Robin Overmyer, an extraordinary assistant in the Albuquerque accounting center, noticed the two outgoing wire requests in the junk mail folder. The two requests appeared to be sent from an escrow officer at a branch office in New Mexico.

Robin contacted the escrow officer to let her know she needed to send her outgoing wires to the new email account established for receiving outgoing wire requests. Her response was, "What wires?" She had not sent any wire requests that morning.

Robin was very concerned. She printed the outgoing wire requests and reviewed them. There were several different type fonts used on each request form, fields were empty and incorrect information was input in some of the fields.

Also, the wire requests were signed by two check signers that work in different office locations. The time printed at the bottom of the wires was also two hours ahead of the Albuquerque time zone. It all looked very suspicious and Robin was sure it was an attempt at fraud.

She called the accounting center in Arizona to make sure they had not received the outgoing wire requests. They had not. She forwarded the wire requests to the accounting manager for her reference. That way if they did receive the same outgoing wires, they would not process them.

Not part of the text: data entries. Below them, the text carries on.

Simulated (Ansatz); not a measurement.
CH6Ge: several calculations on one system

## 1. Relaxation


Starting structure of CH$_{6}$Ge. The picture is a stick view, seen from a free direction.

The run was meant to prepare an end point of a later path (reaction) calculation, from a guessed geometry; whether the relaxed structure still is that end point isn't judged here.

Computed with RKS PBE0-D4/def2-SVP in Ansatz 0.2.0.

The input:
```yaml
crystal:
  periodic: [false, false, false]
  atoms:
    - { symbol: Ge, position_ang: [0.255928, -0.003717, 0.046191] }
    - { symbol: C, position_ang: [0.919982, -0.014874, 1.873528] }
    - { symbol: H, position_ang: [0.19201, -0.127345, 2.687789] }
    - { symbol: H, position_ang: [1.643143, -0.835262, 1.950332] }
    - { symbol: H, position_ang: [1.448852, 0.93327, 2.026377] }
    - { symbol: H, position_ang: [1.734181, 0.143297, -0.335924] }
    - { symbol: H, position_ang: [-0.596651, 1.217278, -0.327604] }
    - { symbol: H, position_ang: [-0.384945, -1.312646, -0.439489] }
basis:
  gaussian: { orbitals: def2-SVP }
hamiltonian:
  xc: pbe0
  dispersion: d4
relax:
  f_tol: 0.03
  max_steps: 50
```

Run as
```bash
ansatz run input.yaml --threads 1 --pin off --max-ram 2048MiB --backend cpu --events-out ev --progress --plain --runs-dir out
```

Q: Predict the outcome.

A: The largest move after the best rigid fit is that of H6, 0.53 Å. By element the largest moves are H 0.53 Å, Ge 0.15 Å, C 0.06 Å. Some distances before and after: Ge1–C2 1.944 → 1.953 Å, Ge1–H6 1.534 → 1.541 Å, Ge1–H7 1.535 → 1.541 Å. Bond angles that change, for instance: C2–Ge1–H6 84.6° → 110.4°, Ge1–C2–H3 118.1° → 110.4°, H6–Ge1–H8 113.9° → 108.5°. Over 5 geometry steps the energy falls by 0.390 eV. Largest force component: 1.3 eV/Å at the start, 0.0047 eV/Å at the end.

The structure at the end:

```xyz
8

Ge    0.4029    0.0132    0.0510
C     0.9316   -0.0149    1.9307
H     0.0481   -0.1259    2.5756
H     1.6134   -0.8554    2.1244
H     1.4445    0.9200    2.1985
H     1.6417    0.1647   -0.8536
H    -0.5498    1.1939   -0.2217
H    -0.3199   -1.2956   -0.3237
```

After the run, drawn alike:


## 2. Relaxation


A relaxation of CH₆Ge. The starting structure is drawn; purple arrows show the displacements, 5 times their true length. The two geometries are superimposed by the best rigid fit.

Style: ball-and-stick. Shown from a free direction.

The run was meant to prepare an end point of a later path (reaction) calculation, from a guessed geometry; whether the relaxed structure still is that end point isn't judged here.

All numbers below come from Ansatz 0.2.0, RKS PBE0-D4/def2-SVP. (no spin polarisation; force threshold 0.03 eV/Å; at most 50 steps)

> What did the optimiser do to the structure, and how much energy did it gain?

For her keen sense of wrongdoing, she saved the Company from a potential loss of $195,604.90. For her efforts she has been rewarded $1,500 and a letter of recognition from the Company.

 

 
 

MORAL OF THE STORY

When processing an outgoing wire, the accounting center personnel should examine the request form thoroughly, looking for inconsistencies and inaccurate information. In addition, the accounting center should ensure the wire is going to a party to the transaction and there are sufficient funds in the file to fund the outgoing wire.

The fictitious outgoing wire requests received by the accounting center in Albuquerque were all posted on closed files with a zero balance and the wires were directed to parties completely unrelated to the transaction.